Lac-Mégantic trial judge exhorts jurors to try to agree on verdict

After 6 days of deliberations, jurors seek guidance on what to do in event they cannot agree

Image | Lac Megantic Trial 20171002

Caption: Train driver Thomas Harding, left, leaves the courtroom during a break last fall. The jury in the case has so far been unable to reach a verdict. (Ryan Remiorz/Canadian Press)
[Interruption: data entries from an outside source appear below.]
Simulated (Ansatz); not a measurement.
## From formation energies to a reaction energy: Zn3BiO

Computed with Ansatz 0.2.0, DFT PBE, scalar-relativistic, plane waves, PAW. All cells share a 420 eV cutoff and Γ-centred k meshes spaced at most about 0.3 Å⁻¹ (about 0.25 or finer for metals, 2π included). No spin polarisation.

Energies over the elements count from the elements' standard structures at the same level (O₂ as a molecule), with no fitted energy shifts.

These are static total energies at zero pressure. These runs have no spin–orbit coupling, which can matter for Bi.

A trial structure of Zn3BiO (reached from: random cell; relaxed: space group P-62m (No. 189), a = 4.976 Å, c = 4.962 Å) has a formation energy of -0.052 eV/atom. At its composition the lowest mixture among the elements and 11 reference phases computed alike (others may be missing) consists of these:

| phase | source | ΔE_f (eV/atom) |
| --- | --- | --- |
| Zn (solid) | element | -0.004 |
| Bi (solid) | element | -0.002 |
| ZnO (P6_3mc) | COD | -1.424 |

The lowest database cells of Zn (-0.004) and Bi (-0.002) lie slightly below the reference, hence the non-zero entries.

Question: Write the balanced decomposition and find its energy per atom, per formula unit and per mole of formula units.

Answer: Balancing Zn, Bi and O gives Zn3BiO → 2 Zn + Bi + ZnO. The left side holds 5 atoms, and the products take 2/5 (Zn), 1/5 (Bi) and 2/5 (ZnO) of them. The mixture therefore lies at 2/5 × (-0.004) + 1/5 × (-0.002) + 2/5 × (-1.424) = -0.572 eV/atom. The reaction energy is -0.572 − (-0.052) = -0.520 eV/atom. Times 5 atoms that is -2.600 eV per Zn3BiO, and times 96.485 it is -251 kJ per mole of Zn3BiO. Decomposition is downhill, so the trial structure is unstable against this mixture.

A Quebec Superior Court judge has urged the jury in the trial of three former railway workers charged in the Lac-Mégantic rail disaster to continue deliberations and try to reach a unanimous verdict.
"Would you please try once again to reach a verdict?" Justice Gaétan Dumas asked the eight men and four women who have been deliberating for six days now at the courthouse in Sherbrooke, Que.
On Tuesday afternoon, jurors sent a note to the judge seeking guidance on how to proceed.
"We are at an impasse. What happens in the event we cannot agree?" jurors asked.
The jurors are deciding the fate of Tom Harding, Richard Labrie and Jean Demaître. The three men are each charged with criminal negligence causing death, in the July 6, 2013, tragedy in which 47 people were killed when a runaway train carrying crude oil derailed and exploded.
All three men have pleaded not guilty.
Harding was the train's engineer, Labrie the rail traffic controller, and Demaître was the manager of train operations in Quebec.

Sombre jury

Called back to the courtroom, the jurors looked sombre and disappointed once the judge asked them to continue deliberations.
Dumas told them it is not mandatory that they reach a unanimous verdict, but it's the desirable outcome.
"I have the authority to discharge you from giving a verdict where further deliberation is evidently useless in helping you reach a unanimous verdict, however, that right is not to be given lightly or at the first sign of difficulty," he said.
Dumas told them juries are often able to reach a verdict when given more time.
He also reminded them they took an oath promising to render a verdict based on their opinion of the evidence.
"We expect you to pool your views of the evidence, but it does not require you to put aside your own views of the evidence," he said.
"You should not be tempted to change your mind in order to reach a unanimous verdict."
"Failure to reach a unanimous verdict will not reflect badly on you," Dumas added, "provided you have tried to the best of your abilities, based on the evidence."

9 possible verdicts

Prior to calling the jurors back to the courtroom to give them guidance, Dumas told lawyers, reporters and the courtroom audience that it's possible the jury has agreed on a verdict for one or two of the accused but not for the third.
"I don't see any legal problems if there is a unanimous verdict for one and an impasse for the other two," he said.
"If, after a reasonable delay, they come back to us and are still at an impasse, I could remind them that there are three separate trials and it's possible for them to reach verdicts on just one or two," Dumas told the courtroom.
Outside the courtroom, lawyers for the three men said they were reluctant to speculate on the jury's deliberations.
"There are nine possible verdicts," said Charles Shearson, one of the lawyers for Harding, the locomotive engineer.
Each of the three defendants could be found guilty or not guilty of criminal negligence causing 47 deaths. A guilty verdict carries a maximum sentence of life in prison.
However, in his instructions to jurors last Wednesday, Dumas said that if they find Harding not guilty of criminal negligence, they must consider the lesser charges of dangerous operation of railway equipment causing death, and dangerous operation of railway equipment. Those charges carry maximum sentences of 14 years and five years, respectively.